There are the weekend warriors who just need a truck for hauling their fishing boat down to the lake or their popup RV up to the mountain. Then there are those who need a truck for the weekday, for the nine to five (or dawn to sundown). If you need a truck at the work site or to get your gear to your clients, this article is for you. We're not even going to bother with half-ton pickups. We know you need a heavy duty truck for the biggest, more grueling jobs. In this comparison guide, we compare the Ford F-250 to the Ford F-350 for your business needs.
Exterior and Styling: Tie
First off, there are plenty of features that the F-250 and F-350 have in common. For example, the exterior is largely the same. They share the same bed size, cab, and trim options. The only difference in exterior between the F-250 and the F-350 is that some F-350s come with dual rear wheels. In short, the F-250 and F-350 seat the same number of people, have the same cargo room, and boast the same options. The difference is mostly power level.

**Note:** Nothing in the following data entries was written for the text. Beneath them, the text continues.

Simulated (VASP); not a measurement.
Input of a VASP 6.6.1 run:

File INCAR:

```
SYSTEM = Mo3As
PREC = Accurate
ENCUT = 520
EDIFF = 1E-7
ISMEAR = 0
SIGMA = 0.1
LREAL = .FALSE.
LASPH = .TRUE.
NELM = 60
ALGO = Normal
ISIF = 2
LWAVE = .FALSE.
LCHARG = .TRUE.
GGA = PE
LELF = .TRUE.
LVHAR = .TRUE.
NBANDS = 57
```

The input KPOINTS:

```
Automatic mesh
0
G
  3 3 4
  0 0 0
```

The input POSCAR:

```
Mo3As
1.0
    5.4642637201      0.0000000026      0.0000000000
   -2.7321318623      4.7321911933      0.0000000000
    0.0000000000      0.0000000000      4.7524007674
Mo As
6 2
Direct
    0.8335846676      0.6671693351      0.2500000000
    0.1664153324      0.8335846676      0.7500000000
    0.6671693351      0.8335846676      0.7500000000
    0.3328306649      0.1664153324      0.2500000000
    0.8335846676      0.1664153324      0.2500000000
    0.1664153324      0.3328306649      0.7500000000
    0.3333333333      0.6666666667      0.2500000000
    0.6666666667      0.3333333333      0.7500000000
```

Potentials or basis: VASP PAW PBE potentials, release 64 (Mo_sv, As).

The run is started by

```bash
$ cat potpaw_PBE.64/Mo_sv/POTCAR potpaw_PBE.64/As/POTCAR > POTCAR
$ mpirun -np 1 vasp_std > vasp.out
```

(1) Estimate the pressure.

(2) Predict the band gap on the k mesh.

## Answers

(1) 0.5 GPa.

Towing and Payload Capacity: Ford F-350
This is where the rubber meets the concrete. A Ford F-250 can tow plenty, but some people have monstrous loads and need a monster to tow them. The 2019 F-250 tows up to 18,500 pounds when properly equipped, but the F-350 doesn't max out until you hit 32,000 pounds. You know what they say about movers and shakers. Some move earth, some make earthquakes. The Ford F-350 is the latter. If you own a landscaping service or plumbing company, a Ford F-250 will do you just fine. But if you haul concrete or tree trunks, the F-350 is a better fit.
If we compare payload capacity, we see a similar divide. This is where you store your gear or fill the bed with everything from gravel to demolition debris. The F-250 can handle loads up to 4,270 pounds while the F-350 isn't done until you hit almost double that: 7,640 pounds.
Engines and Power: Tie
There are the same engine options here. Both the F-250 and F-350 offer either a 6.2-liter Boss SOHC V8 engine, which delivers 385 horsepower and 430 pound-feet of torque, or the 6.7-liter turbodiesel Power Stroke V8, which offers 450 horsepower and 935 pound-feet of torque. So whether you're hauling dirt or towing a utility trailer, the difference between the F-250 and F-350 isn't so much about what's under the hood as how the truck is built.
When you decide what's best for your business, just think about what you need to tow and haul. And let the numbers be your guide.